The team recommended three major strategies for Unilever:

  • Incorporate educational programs on hand washing in elementary schools in India
  • Switch to fair-trade suppliers of palm oil—which is used in manufacturing soap—in order to reduce its environmental footprint
  • Launch marketing campaigns at large, religious festivals in India to reach the target audience of families

After impressing a panel of first-round judges with their recommendations, the Quinlan team was one of four to advance to the semifinals. In the semifinals, the team presented to a different panel of judges and answered questions on their strategy for Unilever's LifeBuoy soap in India.  

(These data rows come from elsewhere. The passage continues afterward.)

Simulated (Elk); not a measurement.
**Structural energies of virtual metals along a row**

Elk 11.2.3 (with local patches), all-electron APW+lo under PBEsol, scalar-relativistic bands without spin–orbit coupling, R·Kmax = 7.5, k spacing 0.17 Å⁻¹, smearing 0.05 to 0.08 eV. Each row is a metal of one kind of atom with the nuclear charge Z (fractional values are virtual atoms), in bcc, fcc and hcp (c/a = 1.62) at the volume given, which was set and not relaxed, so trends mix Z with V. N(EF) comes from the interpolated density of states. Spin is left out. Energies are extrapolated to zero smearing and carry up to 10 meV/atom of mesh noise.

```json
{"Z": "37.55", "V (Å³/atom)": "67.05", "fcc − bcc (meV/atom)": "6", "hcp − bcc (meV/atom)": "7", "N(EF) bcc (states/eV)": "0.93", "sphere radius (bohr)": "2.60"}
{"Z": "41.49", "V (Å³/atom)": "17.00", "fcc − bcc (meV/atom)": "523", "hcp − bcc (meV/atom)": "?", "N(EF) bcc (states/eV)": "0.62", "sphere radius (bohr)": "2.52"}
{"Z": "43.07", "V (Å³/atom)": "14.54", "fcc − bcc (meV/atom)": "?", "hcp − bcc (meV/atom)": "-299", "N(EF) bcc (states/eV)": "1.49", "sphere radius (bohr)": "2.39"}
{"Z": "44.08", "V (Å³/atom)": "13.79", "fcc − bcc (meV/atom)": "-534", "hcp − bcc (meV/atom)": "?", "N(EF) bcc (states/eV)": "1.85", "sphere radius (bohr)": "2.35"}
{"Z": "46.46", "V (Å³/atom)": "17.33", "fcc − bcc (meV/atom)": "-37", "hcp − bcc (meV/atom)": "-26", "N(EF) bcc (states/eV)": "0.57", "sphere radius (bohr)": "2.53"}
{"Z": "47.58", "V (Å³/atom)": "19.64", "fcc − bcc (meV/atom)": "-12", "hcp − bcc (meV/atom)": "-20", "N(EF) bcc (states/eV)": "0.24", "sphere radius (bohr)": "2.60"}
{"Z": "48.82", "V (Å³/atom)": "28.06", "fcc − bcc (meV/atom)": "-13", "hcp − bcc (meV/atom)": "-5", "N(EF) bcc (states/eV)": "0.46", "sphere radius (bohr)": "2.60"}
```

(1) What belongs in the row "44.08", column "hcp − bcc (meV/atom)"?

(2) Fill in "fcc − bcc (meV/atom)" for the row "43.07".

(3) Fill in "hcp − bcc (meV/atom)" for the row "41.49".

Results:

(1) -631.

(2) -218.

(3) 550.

Presentation is everything, so it was a great learning experience for my team to present our ideas and solutions to an esteemed group of professionals,” says Kern.

Preparation is key to success

The undergraduates did extensive preparation for the competition, including studying film of cases from previous years and reviewing different models and ratios they could implement when analyzing their own case at the competition. The team also prepared by revisiting key concepts learned from their time at Quinlan.

“I was able to understand consumer behavior and forecast what trajectory Unilever should take thanks to my introduction to marketing class taught by Professor Jenna Drenten,” says Karwowski. The students then worked to refine their presentation skills to ensure that their message was delivered convincingly.

“We met with Professor Cinar before leaving to go over case expectations and the importance of slide presentation,” says Kern. “Her feedback really helped our team deliver a strong and detailed presentation to the judges that we were very proud of.”

A powerful learning experience

After the competition, the students reflected on the value of their experience.

“My team and I were excited to see how what we learned in the classroom could be applied to real-world problems,” says Karowaski. “Our third place finish makes us optimistic that Loyola is preparing us well for the future.”

The team agrees, however, that the best part of this experience was working as a cohesive group and learning from one another.

“We really bonded as a team and pulled out each others' strengths,” Karwowski adds.